Consider the human capital dimension. TSMC's competitive advantage rests not primarily on its equipment — its competitors buy similar machines from the same vendors — but on its process engineering culture. TSMC employs approximately 73,000 people, of whom roughly 12,000 hold PhD or master's degrees in semiconductor-related disciplines. These engineers have spent decades refining the manufacturing processes that allow TSMC to achieve yields above ninety-five per cent on its most advanced nodes — yields that Intel, with decades of its own experience, has struggled to match. This knowledge is deeply institutional. It lives in the calibration procedures, the defect classification databases, the equipment qualification protocols, and the thousands of small process adjustments that experienced engineers make based on pattern recognition developed over years of working with a specific tool set on a specific process flow.
A semiconductor fab without its own process development capability is a toll manufacturer, not a technology company. It can produce what others have designed but cannot create what the market will demand next. Europe is paying billions for the former and calling it the latter.
Editorial analysis
The ESMC fab in Dresden will receive its process of record from TSMC headquarters in Hsinchu. When a process issue arises — as it inevitably will, because semiconductor manufacturing involves troubleshooting issues on a daily basis — the resolution path will run through TSMC's engineering organisation, not through a European research institution. The fab's technology roadmap will be determined in Taiwan, based on TSMC's global strategic priorities, not on European industrial needs. If TSMC decides that 12-nanometre technology is no longer worth supporting because its global customers have migrated to more advanced nodes, the Dresden fab will face the same obsolescence risk as any other branch operation of a foreign parent.
Where Europe Actually Leads — and Where It Does Not
The European semiconductor industry is not weak. It is lopsided. In certain segments, European companies are global leaders. Infineon is the world's largest manufacturer of automotive semiconductors and power electronics. NXP dominates the automotive networking and security chip markets. STMicroelectronics has strong positions in sensors, microcontrollers, and silicon carbide power devices. These companies design and manufacture chips that go into virtually every car, industrial robot, and power conversion system on earth. They are formidable businesses with deep technical moats.
ASML, as discussed, occupies what may be the most powerful single-company position in any global supply chain. Without ASML's lithography tools, no one on earth can manufacture chips at the leading edge. This is not a contingent advantage — it is a structural monopoly built on three decades of research, approximately twenty billion euros in cumulative R&D investment, and an ecosystem of over 800 suppliers, many of them European, that produce the optical systems, laser sources, and precision mechanics that make EUV lithography possible. Zeiss, the German optics company, produces the mirror systems for EUV tools — mirrors polished to a flatness of less than one-tenth of a nanometre, a surface quality so extreme that if the mirror were the size of Germany, the tallest bump would be less than one millimetre high.

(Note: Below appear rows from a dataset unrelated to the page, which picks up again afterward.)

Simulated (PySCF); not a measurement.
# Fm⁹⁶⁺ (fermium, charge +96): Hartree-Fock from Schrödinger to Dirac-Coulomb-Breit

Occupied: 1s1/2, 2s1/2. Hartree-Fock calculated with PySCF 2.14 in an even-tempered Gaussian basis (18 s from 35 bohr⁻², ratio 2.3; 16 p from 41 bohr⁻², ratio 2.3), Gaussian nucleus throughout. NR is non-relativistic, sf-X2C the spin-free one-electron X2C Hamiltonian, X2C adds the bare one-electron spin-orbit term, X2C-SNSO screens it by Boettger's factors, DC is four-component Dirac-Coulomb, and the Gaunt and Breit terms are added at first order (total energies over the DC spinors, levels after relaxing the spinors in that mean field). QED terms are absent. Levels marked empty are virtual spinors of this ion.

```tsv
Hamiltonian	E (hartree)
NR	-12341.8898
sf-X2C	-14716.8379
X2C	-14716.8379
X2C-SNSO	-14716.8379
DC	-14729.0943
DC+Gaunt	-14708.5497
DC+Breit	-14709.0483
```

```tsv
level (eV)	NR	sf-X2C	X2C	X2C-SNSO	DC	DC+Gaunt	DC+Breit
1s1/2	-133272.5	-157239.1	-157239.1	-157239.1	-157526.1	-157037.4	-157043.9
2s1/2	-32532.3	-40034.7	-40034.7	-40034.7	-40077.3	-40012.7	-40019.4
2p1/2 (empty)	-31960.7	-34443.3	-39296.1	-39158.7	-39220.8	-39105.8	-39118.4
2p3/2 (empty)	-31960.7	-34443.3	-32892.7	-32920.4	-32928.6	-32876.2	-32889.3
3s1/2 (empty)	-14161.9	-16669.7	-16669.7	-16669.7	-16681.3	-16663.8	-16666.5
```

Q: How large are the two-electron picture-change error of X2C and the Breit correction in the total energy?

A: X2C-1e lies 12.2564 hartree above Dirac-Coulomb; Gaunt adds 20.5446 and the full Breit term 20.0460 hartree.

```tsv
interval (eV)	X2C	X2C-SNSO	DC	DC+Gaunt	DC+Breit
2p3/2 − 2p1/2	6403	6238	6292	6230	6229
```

- ASML (Netherlands): Sole global supplier of EUV lithography — the defining tool for leading-edge chip production
- Infineon (Germany): World's #1 in automotive semiconductors and power electronics
- NXP (Netherlands): Global leader in automotive networking, security chips, and NFC
- STMicroelectronics (Switzerland/France/Italy): Leading positions in sensors, microcontrollers, SiC power devices
- Zeiss (Germany): Sole supplier of EUV optical systems to ASML — the optics that make sub-7nm possible
- Siltronic (Germany): One of five global suppliers of 300mm silicon wafers
- Merck KGaA (Germany): Major supplier of specialty chemicals and electronic materials for chip fabrication
- imec (Belgium): World's leading semiconductor R&D centre, partnering with every major chipmaker on next-generation process development
And then there is imec. Based in Leuven, Belgium, the Interuniversity Microelectronics Centre is arguably the most important semiconductor research institution in the world. Every major chipmaker — TSMC, Samsung, Intel, and increasingly Chinese firms — sends engineers to imec to work on next-generation process development. imec's pilot line runs processes two to three technology generations ahead of what is in commercial production. It is the place where the fundamental research questions of how to keep shrinking transistors get answered before the answers are transferred to commercial fabs. Europe hosts the world's premier semiconductor research centre. It simply does not translate that research into commercial manufacturing at scale.
This is the core asymmetry. Europe has world-class capabilities in semiconductor equipment, materials, research, and certain categories of chip design. What it lacks is the large-scale, high-volume advanced manufacturing capability that converts those upstream advantages into downstream products. It is as if Europe had invented the internal combustion engine, built the world's best machine tools, and trained the finest automotive engineers — but outsourced the actual assembly of cars to factories in other continents. The upstream brilliance is real. The downstream absence is also real. And the Dresden fab does not bridge this gap. It fills a specific supply chain need at mature nodes while the strategic question of leading-edge capability remains unanswered.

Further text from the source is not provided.